The fiscal problems run deeper still. In 1999 the city approved a $210 million expansion and upgrade for the center, eventually completed just before the economy turned sour in 2001. In rosier economic times, Minneapolis again assumed debt to fund the project. The total outstanding debt for the facility now stands at $323 million; nearly a third, or $19.5 million, of the Convention Center's expenses in 2004 consist of debt service.
In 1997, the state agreed to pitch in $87 million for the renovations, but that, too, came with a price. Then-Governor Arne Carlson agreed to the deal, but many on the council, including Minn, felt that the city was snookered in the process. "There's a feeling that the state contributed 15 percent of the cost and receives 85 percent of the taxes," Born says, "while the city shouldered 85 percent of the debt and gets 15 percent of the tax bases."
Exactly how much money the convention center makes for the state is hard to say. But there seems little doubt that the state makes money from the deal. One remedy would be for Minneapolis to restructure its tax-revenue agreement with the state, but that certainly won't happen anytime soon. The state is grappling with its own $5 billion deficit, and many conservatives at the Capitol, including Governor Tim Pawlenty, are openly hostile toward the notion of forking over cash to Minneapolis.

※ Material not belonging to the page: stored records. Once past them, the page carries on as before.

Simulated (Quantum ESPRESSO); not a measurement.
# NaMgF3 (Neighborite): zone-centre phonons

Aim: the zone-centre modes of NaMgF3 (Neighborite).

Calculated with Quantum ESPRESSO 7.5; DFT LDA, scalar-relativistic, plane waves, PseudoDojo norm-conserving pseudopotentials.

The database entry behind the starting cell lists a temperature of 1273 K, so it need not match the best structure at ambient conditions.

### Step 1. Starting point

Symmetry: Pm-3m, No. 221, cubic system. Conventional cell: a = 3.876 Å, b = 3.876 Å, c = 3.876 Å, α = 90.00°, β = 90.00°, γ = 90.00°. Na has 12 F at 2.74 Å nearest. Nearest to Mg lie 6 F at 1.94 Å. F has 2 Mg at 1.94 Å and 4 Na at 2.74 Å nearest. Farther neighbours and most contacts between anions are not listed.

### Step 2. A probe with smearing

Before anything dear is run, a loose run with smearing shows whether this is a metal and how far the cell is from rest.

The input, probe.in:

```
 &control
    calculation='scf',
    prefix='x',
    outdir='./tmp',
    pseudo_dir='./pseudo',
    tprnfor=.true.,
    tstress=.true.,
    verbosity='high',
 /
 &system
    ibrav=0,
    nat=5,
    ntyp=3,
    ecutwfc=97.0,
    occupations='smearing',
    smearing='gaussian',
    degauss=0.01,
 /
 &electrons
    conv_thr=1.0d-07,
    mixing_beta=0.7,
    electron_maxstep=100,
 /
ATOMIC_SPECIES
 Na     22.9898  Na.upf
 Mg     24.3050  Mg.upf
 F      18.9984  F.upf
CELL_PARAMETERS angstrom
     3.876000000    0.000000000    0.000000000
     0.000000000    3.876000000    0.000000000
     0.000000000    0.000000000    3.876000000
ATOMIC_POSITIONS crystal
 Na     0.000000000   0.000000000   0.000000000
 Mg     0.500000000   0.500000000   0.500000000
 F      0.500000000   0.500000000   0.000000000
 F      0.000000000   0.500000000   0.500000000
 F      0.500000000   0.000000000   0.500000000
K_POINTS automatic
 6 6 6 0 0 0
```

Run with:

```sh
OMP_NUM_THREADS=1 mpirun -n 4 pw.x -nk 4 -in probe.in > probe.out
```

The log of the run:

In other words, the city will be left to struggle with its past sins and errors of judgment. "Minneapolis was willingly screwed by a Democrat in Perpich, then by a moderate Republican in Arne Carlson," Minn concludes. "I have no reason to believe the ultra-conservative Pawlenty will do anything but continue to screw us."
For the next five years, Born figures the convention center can break even by taking from a reserve fund with nearly $20 million earmarked to cover operating losses.